When I am left to my own devices, I don’t distinguish politics from government.  I don’t even distinguish public from private.  I would be happy to call it all “politics” and to define politics as “the authoritative allocation of resources,” (David Easton)  His colleague, Harold Lasswell made it catchier when he said politics is the study of  “who gets what, when, and how.” 

When I came into the field of political science in the early 1960s—I didn’t actually become a practitioner of electoral politics until the early 1980s—the best people I could find were backing away from the idea that studying “politics” meant studying “government.”  This was the era of “the politics of…”  You know, “the politics of marriage, the politics of infrastructure reform, the politics of fashion design.”  I was attracted to the breadth and flexibility of that notion and, in fact, my own commitment to studying political psychology would not be possible without it. 

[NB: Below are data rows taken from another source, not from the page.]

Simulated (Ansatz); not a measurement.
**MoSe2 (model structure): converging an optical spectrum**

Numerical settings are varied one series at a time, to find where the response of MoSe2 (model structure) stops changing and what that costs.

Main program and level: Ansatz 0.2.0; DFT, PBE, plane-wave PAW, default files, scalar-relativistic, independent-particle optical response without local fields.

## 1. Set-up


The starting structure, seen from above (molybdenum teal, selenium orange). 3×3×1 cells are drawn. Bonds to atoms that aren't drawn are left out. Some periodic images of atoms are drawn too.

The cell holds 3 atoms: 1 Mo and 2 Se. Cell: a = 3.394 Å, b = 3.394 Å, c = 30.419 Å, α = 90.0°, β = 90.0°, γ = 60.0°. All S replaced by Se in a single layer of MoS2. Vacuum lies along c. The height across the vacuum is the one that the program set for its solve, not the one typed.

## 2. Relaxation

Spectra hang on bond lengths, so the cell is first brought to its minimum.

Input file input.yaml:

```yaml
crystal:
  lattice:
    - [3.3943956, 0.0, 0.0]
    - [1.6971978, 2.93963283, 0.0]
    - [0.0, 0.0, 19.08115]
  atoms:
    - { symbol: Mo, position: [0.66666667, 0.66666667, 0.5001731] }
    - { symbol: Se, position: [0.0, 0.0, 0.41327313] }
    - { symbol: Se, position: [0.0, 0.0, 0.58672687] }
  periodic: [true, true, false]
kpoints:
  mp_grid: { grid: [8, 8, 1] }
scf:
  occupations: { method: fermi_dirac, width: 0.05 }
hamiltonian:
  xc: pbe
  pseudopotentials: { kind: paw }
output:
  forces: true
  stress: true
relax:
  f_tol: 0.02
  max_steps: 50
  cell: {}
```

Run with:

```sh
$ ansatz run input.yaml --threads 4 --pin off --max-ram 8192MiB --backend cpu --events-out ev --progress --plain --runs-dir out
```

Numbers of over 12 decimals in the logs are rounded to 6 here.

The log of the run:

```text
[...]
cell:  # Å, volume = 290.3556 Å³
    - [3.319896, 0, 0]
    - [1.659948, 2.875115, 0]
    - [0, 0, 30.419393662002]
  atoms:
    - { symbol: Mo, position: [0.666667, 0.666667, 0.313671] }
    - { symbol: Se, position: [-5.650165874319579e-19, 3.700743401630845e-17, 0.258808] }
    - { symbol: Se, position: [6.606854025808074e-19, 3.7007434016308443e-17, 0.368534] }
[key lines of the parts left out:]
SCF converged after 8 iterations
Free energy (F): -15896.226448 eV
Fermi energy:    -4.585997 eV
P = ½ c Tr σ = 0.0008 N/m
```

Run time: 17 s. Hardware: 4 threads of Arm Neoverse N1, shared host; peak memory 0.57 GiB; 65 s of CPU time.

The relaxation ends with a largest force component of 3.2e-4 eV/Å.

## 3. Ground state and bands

I like Easton’s definition, provided I could make two small reservations.  The first is to add “risks” to “resources.”  Politics is as often about who runs the risks as it is about who gets the resources.  You could squeeze them together by saying that “indemnification” is a “resource,” but I don’t want to.  The second is to point out that “preventing resources from being allocated at all” is politics just as much as allocating them is politics.  When I look at the way problems are defined so that they are “not public” or “not urgent” or “not necessary” or “someone else’s fault”—and there are more such—I touch the approach to politics that I have described as my own on the Page given over to my own subfield, political psychology. 

Most of my posts on politics are probably going to come from something I read in that morning’s New York Times or that I heard on NPR or that I read in a recently released poll—I really do like to read polls.  Here are some samples of the kinds of things I am going to be calling “politics.”  What responsibility does the United States have to bring the blessings of democracy to Iraq and Afghanistan?  Or peace between Israel and its Arab neighbors?  Why?  What should we do about companies that produce greenhouse gases?  A carbon tax?  A cap and trade bill?  Nothing? Does the Constitution give the right to be married to any two people who choose it?  Is there any way to end the current partisan gridlock? 

That’s not much of a list, I grant you, but I did manage to include foreign and domestic issues, economic regulatory issues, cultural and constitutional issues, and political system issues. Somewhere in my checkered past, I learned to run the complete series of political, economic, religious, social, intellectual, and aesthetic (PERSIA) issues.  I’m calling all of them “politics.” 

I will assume, in my consideration of these issues, that people will do what they believe to be in their interest and that we ought not ask them not to.  In the first place, they won’t.  In the second place, it is a nasty ethical knot to say why they should.  If my job is to increase the proportion of agriculture spending that goes directly to the largest agribusiness firms, for instance, on what ethical ground would you ask me to act otherwise?  Or would you hold that no one should have the job I have?  Or that, since someone will surely have that job, that it should not be me or any other right-thinking person?   

In the third place, such an approach is futile.  It may not be completely true that, as the old saw has it, “where I stand is determined by where I sit,” but it really is true that over time, everyone comes to see the world in a way that highlights these issues but not those, and that validates these positions on those issues, but not those.  And “these” turn out to be vitally connected to that person’s self-interest—not necessarily to economic interest, but there are lots of other kinds of  self-interest. 

That may sound like an amoral and deterministic view of politics, but I don’t think it is.  Here’s why. I think that the governing entity as a whole—polity, economy, and society—can find ways to encourage, assist, or compel people do what needs to be done.  It may take both carrots and sticks in all three areas, but when what they want to do in their self-interest and what we need for them to do in the interest of us all coincide, “the political problem” will have been solved. For the moment. 

Furthermore, public actors often act in what they think is their interest when it is not.  In those cases, just clarifying what actions would meet their own present sense of their own interest is enough to bring about substantial changes.   And no law of motivation or reinforcement requires any actor to choose the narrow over the broad interest, or the immediate over the long-term interest.  All those have the same reliably selfish motivation that our Founders counted on, but today they have dramatically different outcomes. 

So choosing the more beneficial outcome is the right thing to do.  And public and private actors can be moved to change from responding exclusively to one set of potential rewards and punishments to another set.  So my approach is, in fact, neither amoral nor deterministic.  It isn’t perfect, of course, but it’s close enough for politics.